Previously on this blog I wrote a small post on the most succinct word (link). Here’s another word that has such a delicate and beautiful meaning, and has no immediate translation in English:
Saudade: [n] A vague and constant desire for something that does not and probably cannot exist.
The closest English word is perhaps ‘yearning’, but saudade carries with it a heavier, gloomy connotation. A melancholic, brooding emptiness… a feeling of despair that’s associated with the fact that the object of yearning (whether a place, person, or a situation) is unattainable.
I don’t think there’s any Hindi synonym for saudade, but this Portuguese word reminded me of one of my favorite songs ‘Dil dhoondhta hai’ written by Gulzar, which comes pretty darn close to the sentiments packed in this sublime word.
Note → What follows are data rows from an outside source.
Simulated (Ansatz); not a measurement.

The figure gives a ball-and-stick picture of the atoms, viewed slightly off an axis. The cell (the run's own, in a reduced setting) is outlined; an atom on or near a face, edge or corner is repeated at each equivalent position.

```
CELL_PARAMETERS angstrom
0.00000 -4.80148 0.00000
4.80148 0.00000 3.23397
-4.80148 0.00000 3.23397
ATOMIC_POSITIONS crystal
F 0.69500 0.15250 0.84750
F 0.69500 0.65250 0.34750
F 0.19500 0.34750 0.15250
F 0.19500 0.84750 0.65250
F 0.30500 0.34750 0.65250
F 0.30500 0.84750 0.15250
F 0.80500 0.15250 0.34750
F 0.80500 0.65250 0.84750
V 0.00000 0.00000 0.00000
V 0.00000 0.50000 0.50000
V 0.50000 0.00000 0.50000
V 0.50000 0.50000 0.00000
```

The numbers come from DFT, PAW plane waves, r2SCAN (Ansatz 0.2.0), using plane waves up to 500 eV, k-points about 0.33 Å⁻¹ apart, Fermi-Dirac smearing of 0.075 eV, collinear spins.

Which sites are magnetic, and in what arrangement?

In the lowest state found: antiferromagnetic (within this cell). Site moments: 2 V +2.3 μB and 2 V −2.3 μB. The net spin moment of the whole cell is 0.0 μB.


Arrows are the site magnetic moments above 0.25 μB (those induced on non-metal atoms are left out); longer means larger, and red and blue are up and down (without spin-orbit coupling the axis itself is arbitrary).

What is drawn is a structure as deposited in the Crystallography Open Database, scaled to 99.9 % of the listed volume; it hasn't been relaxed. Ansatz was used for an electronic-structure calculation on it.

The opening stanza of this song is taken from Ghalib’s famous ghazal ‘Muddat hui hai yaar ko mehmaan kiya hue’. The original refrain went like this:
jee dhoondhta hai phir wohee fursat ke raat din
baiTHe raheiN tasavvur-e-jaanaaN kiye hue
Gulzar took this sher and interpreted it in his own peculiar way. “MiSra Ghalib ka hai, aur kaifiyat har ek ki apni apni […]” as the man himself had said once. He changed the first word jee to dil which improved the consonance of that line.[UPDATE: Not sure about this any more. See the comment section.] Later, ‘aundhe pade rahe’ – which means lying on your back – was a nice touch too; it perfectly evokes a feeling of reverie that this song revolves around.
The composer Madan Mohan, who shared Gulzar’s penchant for Ghalib’s work, made several tunes for this song, but only two were used in the movie. An unused version was later utilized by his son in the movie Veer-Zaara for the song ‘Tere liye, hum hai jiye’. (See this video where the third version can be heard, in Madan Mohan’s voice I believe.)
By the way, can you recall another one of his songs in which Gulzar used one of Ghalib’s verses again?